What was Goodlatte trying to prove?

Despite the best efforts of Congressman Goodlatte and other House Republican leaders to suggest otherwise, the release of former FBI director James Comey’s memos of his conversations with President Trump does not come close to exonerating the president of obstructing justice or other misdeeds.

House Judiciary Committee chair Goodlatte, along with House Intelligence Committee chair Devin Nunes and House Oversight Committee chair Trey Gowdy had pressed for the release of the memos in an effort to discredit Comey and support Trump. The memos, however, do neither. According to a joint statement from the three congressmen:

Former Director Comey’s memos show the President made clear he wanted allegations of collusion, coordination, and conspiracy between his campaign and Russia fully investigated. The memos also made clear the ‘cloud’ President Trump wanted lifted was not the Russian interference in the 2016 election cloud, rather it was the salacious, unsubstantiated allegations related to personal conduct leveled in the dossier.

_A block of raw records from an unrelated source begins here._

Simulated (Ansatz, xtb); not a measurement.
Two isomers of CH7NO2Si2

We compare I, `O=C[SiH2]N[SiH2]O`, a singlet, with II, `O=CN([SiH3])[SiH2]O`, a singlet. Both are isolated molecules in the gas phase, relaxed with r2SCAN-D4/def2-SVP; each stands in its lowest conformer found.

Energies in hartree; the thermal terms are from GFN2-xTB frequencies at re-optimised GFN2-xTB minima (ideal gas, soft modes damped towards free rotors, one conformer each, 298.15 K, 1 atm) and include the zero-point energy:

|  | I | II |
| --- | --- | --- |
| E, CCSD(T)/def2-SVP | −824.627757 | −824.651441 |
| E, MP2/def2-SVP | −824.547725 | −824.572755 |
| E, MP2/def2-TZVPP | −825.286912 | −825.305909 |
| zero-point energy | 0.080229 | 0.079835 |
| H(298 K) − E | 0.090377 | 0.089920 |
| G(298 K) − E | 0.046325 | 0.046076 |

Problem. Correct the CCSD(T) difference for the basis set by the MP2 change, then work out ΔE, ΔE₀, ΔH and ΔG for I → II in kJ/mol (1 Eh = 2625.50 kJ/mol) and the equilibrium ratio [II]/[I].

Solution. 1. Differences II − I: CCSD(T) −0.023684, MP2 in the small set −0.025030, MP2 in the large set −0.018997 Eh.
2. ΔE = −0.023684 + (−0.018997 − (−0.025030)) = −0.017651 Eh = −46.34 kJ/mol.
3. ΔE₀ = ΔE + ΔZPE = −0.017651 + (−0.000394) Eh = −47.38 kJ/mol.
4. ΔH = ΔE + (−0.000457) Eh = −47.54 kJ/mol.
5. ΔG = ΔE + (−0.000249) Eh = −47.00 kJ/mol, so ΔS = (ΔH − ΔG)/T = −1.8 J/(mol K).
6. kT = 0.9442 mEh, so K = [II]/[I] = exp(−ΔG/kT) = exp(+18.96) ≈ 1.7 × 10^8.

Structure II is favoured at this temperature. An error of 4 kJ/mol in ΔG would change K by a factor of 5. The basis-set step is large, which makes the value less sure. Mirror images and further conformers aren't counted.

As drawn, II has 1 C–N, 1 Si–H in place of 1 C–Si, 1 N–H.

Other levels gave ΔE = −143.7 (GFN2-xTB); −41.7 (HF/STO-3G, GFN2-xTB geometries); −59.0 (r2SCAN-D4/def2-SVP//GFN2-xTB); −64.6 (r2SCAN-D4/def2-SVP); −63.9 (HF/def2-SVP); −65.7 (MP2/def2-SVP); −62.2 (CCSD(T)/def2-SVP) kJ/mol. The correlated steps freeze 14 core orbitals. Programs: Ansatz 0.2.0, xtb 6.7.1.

The memos also show former Director Comey never wrote that he felt obstructed or threatened. While former Director Comey went to great lengths to set dining room scenes, discuss height requirements, describe the multiple times he felt complimented, and myriad other extraneous facts, he never once mentioned the most relevant fact of all, which was whether he felt obstructed in his investigation.

But as Greg Sargent writes at The Washington Post:

Comey’s failure to spell out explicitly that he “felt obstructed” has no bearing on the question of whether Trump actually did obstruct justice. “Comey’s feelings about this are not relevant,” Stephen Vladeck, a law professor at the University of Texas at Austin, told me this morning. “What matters, politically at least as much as legally, is Trump’s intent in doing what he did.”

For another, the obstruction question also turns on what happened after all of this, which is that Trump fired Comey. These memos, if anything, confirm more credibly than before what Trump’s frame of mind was in leading up to that firing — that is, the level of acquiescence that Trump wanted but did not get from Comey before firing him. These memos go further than before in supplying Trump’s likely motive for the firing.

Importantly, the Republican response shows not a scintilla of concern about the Trump conduct that was actually documented by Comey — zero concern about Trump’s demand for his FBI director’s loyalty or his effort to influence the probe. We don’t know what special counsel Robert S. Mueller III will determine about Trump’s intent or about whether he obstructed justice. But what we do know is that these senior Republicans are not even slightly troubled by the misconduct that Comey has already documented, quite credibly.

And according to a Post editorial:

For his part, the president has said that Mr. Comey is a liar but also that Mr. Comey’s memos exonerate him. The claim is as credible as it is logical.

So the question arises: What were Goodlatte, Nunes and Gowdy trying to prove? Whatever it was, it appears they failed embarrassingly.